Tuesday, April 02, 2013

Ruminating on Availability and Reliability

High availability is a function of both hardware + software combined. In order to design a highly available infrastructure, we have to ensure that all the components are made highly available and not just the database or app servers. This includes the network switches, SSO servers, power supply, etc.

The availability of each component is calculated and then we typically multiply the availabilities of all components together to get the overall availability, usually expressed as a percentage.

Common patterns for high availability are: Clustering & load-balancing, data replication (near real time), warm standby servers, effective DR strategy, etc. From an application architecture perspective availability would depend on effective caching, memory management, hardened security mechanisms, etc.
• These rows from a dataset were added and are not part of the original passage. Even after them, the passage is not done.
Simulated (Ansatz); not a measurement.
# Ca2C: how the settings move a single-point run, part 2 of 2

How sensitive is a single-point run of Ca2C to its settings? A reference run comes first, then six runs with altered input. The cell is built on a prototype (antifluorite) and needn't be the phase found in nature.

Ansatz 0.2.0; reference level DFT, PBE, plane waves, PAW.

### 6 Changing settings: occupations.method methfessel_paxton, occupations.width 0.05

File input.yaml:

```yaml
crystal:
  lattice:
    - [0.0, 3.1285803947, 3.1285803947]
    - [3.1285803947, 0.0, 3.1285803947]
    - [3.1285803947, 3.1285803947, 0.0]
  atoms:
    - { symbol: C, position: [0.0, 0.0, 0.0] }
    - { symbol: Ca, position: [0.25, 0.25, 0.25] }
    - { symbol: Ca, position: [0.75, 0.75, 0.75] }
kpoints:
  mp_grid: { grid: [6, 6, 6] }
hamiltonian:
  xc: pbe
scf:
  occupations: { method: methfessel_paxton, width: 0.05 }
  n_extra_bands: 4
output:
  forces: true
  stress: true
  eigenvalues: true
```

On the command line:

Application downtime occurs not just because of hardware failures, but could be due to lack of adequate testing (including unit testing, integration testing, performance testing, etc.) It's also very important to have proper monitoring mechanisms in place to proactively detect failures, performance issues, etc.

So how is availability typically measured? It is expressed as a percentage; for e.g. 99.9% availability.
To calculate the availability of a component, we need to understand the following 2 concepts:

Mean Time Between Failure (MTBF): It is defined as the average length of time the application runs before failing. Formula: Total Hours Ran / No. of failures (count)

Mean Time To Recovery (MTTR): It is defined as the average length of time needed to repair and restore service after a failure. Formula: Hours spend on repair / Failure Count

Formula: Availability = (MTBF / (MTBF + MTTR)) X 100

Using the above formula, we get the following percentages:

3 nines (99.9% availability) represents about ~ 9 hours of service outage in a single year. 
4 nines (99.99% availability) come to ~ 1 hour of outage in a year. 
5 nines (99.999% availability) represents only about 5 minutes of outage per year.